LOS ANGELES — A lawyer best known for defending the audacious "Barefoot Bandit" said Thursday he is set to defend the US soldier accused of killing 16 villagers in southern Afghanistan.

Attorney John Henry Browne said he spoke with the soldier by phone, and hopes to meet him soon soon, possibly in Kuwait, ahead of a possible court martial.

"He's from here, and he knows who I am," Browne told the Tacoma News Tribune newspaper, adding: "We're making contingency arrangements right now."

The as-yet-unidentified soldier, a US Army staff sergeant who trained as a sniper and has served three tours in Iraq, was stationed at the Joint Base Lewis-McChord in Washington state. The base is just south of Seattle, where Browne is based.

The attorney said the married 38-year-old father of two, a staff sergeant trained as a sniper, asked for Browne to represent him during talks with military officials.

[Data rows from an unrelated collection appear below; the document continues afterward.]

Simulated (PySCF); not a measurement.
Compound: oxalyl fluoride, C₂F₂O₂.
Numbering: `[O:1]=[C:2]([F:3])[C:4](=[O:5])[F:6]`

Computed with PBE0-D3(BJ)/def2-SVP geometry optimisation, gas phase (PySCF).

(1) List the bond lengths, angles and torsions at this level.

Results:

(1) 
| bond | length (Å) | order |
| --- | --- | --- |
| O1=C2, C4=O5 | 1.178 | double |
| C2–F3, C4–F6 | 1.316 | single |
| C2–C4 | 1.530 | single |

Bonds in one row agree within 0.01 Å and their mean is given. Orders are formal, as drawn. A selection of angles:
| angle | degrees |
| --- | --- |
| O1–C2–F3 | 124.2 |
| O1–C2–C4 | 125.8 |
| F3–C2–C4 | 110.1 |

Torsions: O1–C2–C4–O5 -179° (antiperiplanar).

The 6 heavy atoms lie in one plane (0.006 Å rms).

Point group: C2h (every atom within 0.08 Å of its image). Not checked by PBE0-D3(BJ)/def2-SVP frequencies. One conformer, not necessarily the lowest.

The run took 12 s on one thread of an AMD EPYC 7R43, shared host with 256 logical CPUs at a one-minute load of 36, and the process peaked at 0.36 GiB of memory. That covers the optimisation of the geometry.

Browne said he spoke to the soldier early Thursday and met with the soldier's family, which according to media reports moved to the Lewis-McChord base shortly after the weekend shooting.

The suspect has been flown to Kuwait in a first step towards being charged and put on trial outside Afghanistan.

Browne is known for representing Colton Harris-Moore, the so-called "Barefoot Bandit," who was found guilty of a string of audacious crimes across the United States and sentenced in January to 6.5 years prison.

Browne's office said the attorney would later release a statement on the case.

A series of court martials were held last year at Lewis-McChord also involving US soldiers killing Afghan civilians.